A much-praised environmental education grants scheme that has helped thousands of schools to improve their grounds over the past decade has been axed by English Nature, the national environmental agency.

The ending of the scheme, and the Countryside Commission’s simultaneous dropping of its formal commitment to education, revealed last week at the launch of the commission’s new countryside strategy, have been criticised by environmental education bodies working directly with schools.

“At a time when environmental education seemed to be supported as never before, we view these developments with great concern,” said Libby Grundy, assistant director of the Council for Environmental Education.

The English Nature scheme gave schools pump-priming grants of up to Pounds 500 to enable them to improve their grounds, and to develop nature and wildlife areas and outdoor classrooms. In its last year, the scheme had a budget of Pounds 100,000; since it began in 1985, 5,000 schools have benefited.

The scheme has apparently been dropped because of a reduction in English Nature’s government grant. “Very difficult decisions had to be made,” Charlie Rugeroni, senior grants officer, said this week. “The scheme was close to many people’s hearts, and discussions have been intense.”

Similar debates have taken place recently within the Countryside Commission, where education has often been seen as a political hot potato as well as a heavy consumer of resources.

“It’s the dreaded E word; it’s seen as a real black hole,” one insider said. “There’s a lack of political will and support for it at senior management level.”

For the past three years, the commission has been looking at how it can best meet the information needs of children and young people in relation to countryside issues. But with no policy officer now having responsibility for developing education, this work will be severely curtailed.

Again, reductions in government grant are being cited as a major factor. At last week’s launch in London of A Living Countryside, the commission’s strategy document for the next ten years, chairman Richard Simmonds said: “We only have limited resources, and we don’t want to do just a little education badly. ”

But critics of the drastic scaling down of the commission’s education work believe even a minimal amount of support can still have a significant effect.

“It’s ridiculous; I don’t see how you can persuade seven million children of the need for a living countryside unless there’s a proper education element, ” said Bill Lucas, director of Learning through Landscapes.

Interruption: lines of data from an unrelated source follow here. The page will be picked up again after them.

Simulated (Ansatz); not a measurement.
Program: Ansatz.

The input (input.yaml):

The cuts by the two agencies are seen as a retrograde step in the context of initiatives launched by the Department of the Environment and the Department for Education and Employment at a joint conference in February last year, when the two departments collaborated publicly on environmental education for the first time.

The initiatives included a code of practice to improve the quality of environmental education materials; proposals for a national database of materials, sites and practitioners; and guidelines to good practice, now out for consultation from the School Curriculum and Assessment Authority.

“Now we’re no better off than we were at the beginning of last year,” Libby Grundy said. “Environmental education is losing that vital underpinning that it needs from all the players involved.”